Presented by the NYU Center for the Study of Gender & Sexuality. Co-sponsored by the Asian/Pacific/American Institute at NYU.

This panel places in conversation scholars and activists Noelani Goodyear-Kaʻōpua (University of Hawaiʻi, Mānoa) and Angelique V. Nixon (University of the West Indies, Trinidad & Tobago) to highlight the interconnections between the Pacific and the Caribbean through a queer, feminist, and Indigenous studies lens. From the ongoing fight against the settler state in Hawaiʻi to the struggle against an extractivist, tourism-centric model of development in the Caribbean, the panel foregrounds how queer/feminist/Indigenous scholars, activists, and artists make connections between the politics of food, land, water, and sovereignty, and offer a vision for a more livable, mutually dependent future. Moderated by Dean Itsuji Saranillo (NYU Department of Social & Cultural Analysis).
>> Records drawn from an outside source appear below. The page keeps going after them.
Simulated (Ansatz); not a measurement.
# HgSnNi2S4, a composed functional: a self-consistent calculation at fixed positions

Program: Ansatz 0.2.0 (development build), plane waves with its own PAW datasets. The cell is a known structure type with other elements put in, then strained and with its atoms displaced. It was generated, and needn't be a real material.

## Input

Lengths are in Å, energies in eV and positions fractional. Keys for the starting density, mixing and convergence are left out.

No registration required. 

This venue has an elevator and is accessible for wheelchair users. The restroom is all-gender. If you have any access needs, please email csgs@nyu.edu.

Angelique V. Nixon is a Bahamas-born, Trinidad-based writer, artist, community worker and scholar-activist. She is also a Lecturer and Researcher at the Institute for Gender and Development Studies at The University of the West Indies, St. Augustine, Trinidad and Tobago. Angelique’s research, poetry, and artwork have been published and featured widely. She is author of Saltwater Healing – A Myth Memoir and Poems – an art and poetry chapbook collection (Poinciana Paper Press, 2013). Her scholarly book Resisting Paradise: Tourism, Diaspora, and Sexuality in Caribbean Culture (University Press of Mississippi, 2015) won the Caribbean Studies Association 2016 Barbara T. Christian Award for Best Book in the Humanities. As co-chair of the Caribbean IRN (digital network on diverse genders and sexualities), she has co-edited two multimedia online collections: Theorizing Homophobias in the Caribbean: Complexities of Place, Desire, and Belonging (2012) and Love | Hope | Community: Caribbean Sexualities and Social Justice (2017). Her research and teaching areas include Caribbean and postcolonial studies, African diaspora literatures, gender and sexuality studies, tourism and diaspora studies, and transnational migrations. Angelique strives through her activism, writing, and art to disrupt silences, challenge systems of oppression, and carve spaces for resistance and desire.

A lifetime student of and participant in Hawaiian movements, Noelani Goodyear-Kaʻōpua works as professor and Chair of Political Science at the University of Hawaiʻi at Mānoa. Her research has involved documenting, analyzing and proliferating the ways people are transforming imperial and settler colonial relations through Indigenous political values and initiatives. This includes books like The Seeds We Planted: Portraits of a Native Hawaiian Charter School (University of Minnesota Press, 2013) and A Nation Rising: Hawaiian Movements for Life, Land and Sovereignty (Duke University Press, 2014). Her most recent book, Nā Wāhine Koa: Hawaiian Women for Sovereignty and Demilitarization (UH Press, 2019) is a collaboration with four activist women elders who played key roles in catalyzing the contemporary Hawaiian movement. Noe is a co-founder of Hālau Kū Māna public charter school and an active board member for the Kānehūnāmoku Voyaging Academy and Hui o Kuapā Keawanui, both of which use Native Hawaiian ocean-based technologies and practices to help create resilient Indigenous futures. Most of all, Noe is a mother of three and a woman of the ocean.